[Python-Dev] Python syntax checker ?

Jeremy Hylton jeremy@beopen.com
Mon, 25 Sep 2000 10:50:30 -0400 (EDT)


>>>>> "JCA" == James C Ahlstrom <jim@interet.com> writes:

  JCA> The following is based on trying (a great learning experience)
  JCA> to write a better Python lint.

  JCA> There are IMHO two problems with the current Python grammar
  JCA> file.  It is not possible to express operator precedence, so
  JCA> deliberate shift/reduce conflicts are used instead.  That makes
  JCA> the parse tree complicated and non intuitive.  And there is no
  JCA> provision for error productions.  YACC has both of these as
  JCA> built-in features.

  JCA> I also found speed problems with tokenize.py.  AFAIK, it only
  JCA> exists because tokenizer.c does not provide comments as tokens,
  JCA> but eats them instead.  We could modify tokenizer.c, then make
  JCA> tokenize.py be the interface to the fast C tokenizer.  This
  JCA> eliminates the problem of updating both too.

  JCA> So how about re-writing the Python grammar in YACC in order to
  JCA> use its more advanced features??  The simple YACC grammar I
  JCA> wrote for 1.5.2 plus an altered tokenizer.c parsed the whole
  JCA> Lib/*.py in a couple seconds vs. 30 seconds for the first file
  JCA> using Aaron Watters' Python lint grammar written in Python.

Why not use the actual Python parser instead of tokenize.py?  I assume
it is also faster than Aaron's Python lint grammer written in Python.
The compiler in Tools/compiler uses the parser module internally and
produces an AST that is straightforward to use.  (The parse tree
produced by the parser module is fairly low-level.)
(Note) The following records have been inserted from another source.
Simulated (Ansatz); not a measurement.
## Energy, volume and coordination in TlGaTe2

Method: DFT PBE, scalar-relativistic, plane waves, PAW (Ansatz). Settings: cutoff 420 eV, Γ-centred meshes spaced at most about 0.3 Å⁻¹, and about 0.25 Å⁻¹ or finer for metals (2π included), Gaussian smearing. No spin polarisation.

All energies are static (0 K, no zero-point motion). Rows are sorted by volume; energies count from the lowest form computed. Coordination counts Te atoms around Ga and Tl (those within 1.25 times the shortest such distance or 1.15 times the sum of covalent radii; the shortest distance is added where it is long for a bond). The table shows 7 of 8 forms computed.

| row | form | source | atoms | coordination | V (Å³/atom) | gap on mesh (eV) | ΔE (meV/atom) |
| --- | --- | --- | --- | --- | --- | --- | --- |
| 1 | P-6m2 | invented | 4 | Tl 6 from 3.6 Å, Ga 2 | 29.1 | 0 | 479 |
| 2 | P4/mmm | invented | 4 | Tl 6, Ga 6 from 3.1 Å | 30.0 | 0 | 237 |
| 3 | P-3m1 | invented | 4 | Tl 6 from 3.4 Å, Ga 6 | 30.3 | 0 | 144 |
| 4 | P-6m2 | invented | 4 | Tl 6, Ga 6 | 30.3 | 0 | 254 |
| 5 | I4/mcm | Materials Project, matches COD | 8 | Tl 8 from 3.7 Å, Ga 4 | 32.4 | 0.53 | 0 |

There was a thread (on the compiler-sig, I believe) where Moshe and I
noodled with a simple lint-like warnings framework based on the
compiler package.  I don't have the code we ended up with, but I found
an example checker in the mail archives and have included it below.
It checks for NameErrors.

I believe one useful change that Moshe and I arrived at was to avoid
the explicit stack that the code uses (via enterNamespace and
exitNamespace) and instead pass the namespace as an optional extra
argument to the visitXXX methods.

Jeremy

"""Check for NameErrors"""

from compiler import parseFile, walk
from compiler.misc import Stack, Set

import __builtin__
from UserDict import UserDict

class Warning:
    def __init__(self, filename, funcname, lineno):
        self.filename = filename
        self.funcname = funcname
        self.lineno = lineno

    def __str__(self):
        return self._template % self.__dict__

class UndefinedLocal(Warning):
    super_init = Warning.__init__
    
    def __init__(self, filename, funcname, lineno, name):
        self.super_init(filename, funcname, lineno)
        self.name = name

    _template = "%(filename)s:%(lineno)s  " \
                "%(funcname)s undefined local %(name)s"

class NameError(UndefinedLocal):
    _template = "%(filename)s:%(lineno)s  " \
                "%(funcname)s undefined name %(name)s"

class NameSet(UserDict):
    """Track names and the line numbers where they are referenced"""
    def __init__(self):
        self.data = self.names = {}

    def add(self, name, lineno):
        l = self.names.get(name, [])
        l.append(lineno)
        self.names[name] = l

class CheckNames:
    def __init__(self, filename):
        self.filename = filename
        self.warnings = []
        self.scope = Stack()
        self.gUse = NameSet()
        self.gDef = NameSet()
        # _locals is the stack of local namespaces
        # locals is the top of the stack
        self._locals = Stack()
        self.lUse = None
        self.lDef = None
        self.lGlobals = None # var declared global
        # holds scope,def,use,global triples for later analysis
        self.todo = []

    def enterNamespace(self, node):
        self.scope.push(node)
        self.lUse = use = NameSet()
        self.lDef = _def = NameSet()
        self.lGlobals = gbl = NameSet()
        self._locals.push((use, _def, gbl))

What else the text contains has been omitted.